Here's the result of applying Non Rigid Face Tracking on Brad, Rorie, and Vinny, while they were talking about Dark Souls 2.
Basically this computer vision algorithm goes like this:
- Apply Active Shape Model.
- Basically from a set of training images, in this case more than 1000 different images from MUCT database , we learn the mathematical model that approximately describes the pre-annotated facial shape of human. Here's a sample of image with pre-annotated points (also called as landmarks):
- In this case, we learn the most general shape out of the 1000+ images, which we call the canonical shape. However since the general shape is not enough to describes large number of faces (some people has taller nose, more pronounced cheek, etc), we also retain 3 standard deviations from the canonical shape. Here's the sample of learned Active Shape Model:
- For each pre-annotated points, we learn the correlative patch models
- Which basically means that for each landmark point, we apply stochastic gradient descent (randomly pick an image from the image set for 1000 times), in order to find the patch that gives us the best response / result.

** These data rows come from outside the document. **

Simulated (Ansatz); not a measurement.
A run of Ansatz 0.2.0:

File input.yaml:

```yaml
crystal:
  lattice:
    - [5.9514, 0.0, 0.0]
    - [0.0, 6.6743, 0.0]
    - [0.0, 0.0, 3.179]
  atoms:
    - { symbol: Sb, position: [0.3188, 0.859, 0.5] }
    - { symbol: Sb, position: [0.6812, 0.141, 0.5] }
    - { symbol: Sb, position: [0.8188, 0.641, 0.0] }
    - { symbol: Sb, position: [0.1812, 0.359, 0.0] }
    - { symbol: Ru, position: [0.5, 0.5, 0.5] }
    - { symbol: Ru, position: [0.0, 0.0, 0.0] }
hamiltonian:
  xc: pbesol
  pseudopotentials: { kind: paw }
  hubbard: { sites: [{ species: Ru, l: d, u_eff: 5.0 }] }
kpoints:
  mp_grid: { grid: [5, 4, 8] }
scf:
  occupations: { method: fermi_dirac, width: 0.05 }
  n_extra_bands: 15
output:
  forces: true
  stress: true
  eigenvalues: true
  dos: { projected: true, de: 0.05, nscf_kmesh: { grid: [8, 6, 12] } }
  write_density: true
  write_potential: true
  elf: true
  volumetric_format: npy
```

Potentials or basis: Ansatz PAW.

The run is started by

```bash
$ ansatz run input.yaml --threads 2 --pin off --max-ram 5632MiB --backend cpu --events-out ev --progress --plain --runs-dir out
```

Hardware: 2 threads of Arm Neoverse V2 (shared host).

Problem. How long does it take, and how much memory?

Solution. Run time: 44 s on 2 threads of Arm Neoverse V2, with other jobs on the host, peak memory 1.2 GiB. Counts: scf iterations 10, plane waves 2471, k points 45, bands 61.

- In layman terms, rather than learning the whole face, we try to find learn the general facial features for small region / patch of each landmark point. Here's the sample result of learned patch models
- Use Viola Jones Classifier to find the approximate head position in our test data (which is the GiantBomb video), and apply the shape and patch models to fit in the landmark points to each detected faces. Here's the result of it
It's not perfect, it depends on the lighting of the scene, requires 'non difficult' head movement. Anything that depends on Machine Learning is also based on probability, but again this is not a state of the art, there are more robust algorithms out there.
If you're interested, I have the source code here: https://github.com/subokita/Sandbox/tree/master/NonRigidFaceTracking
I have no fucking idea why I decided to post this on GiantBomb though.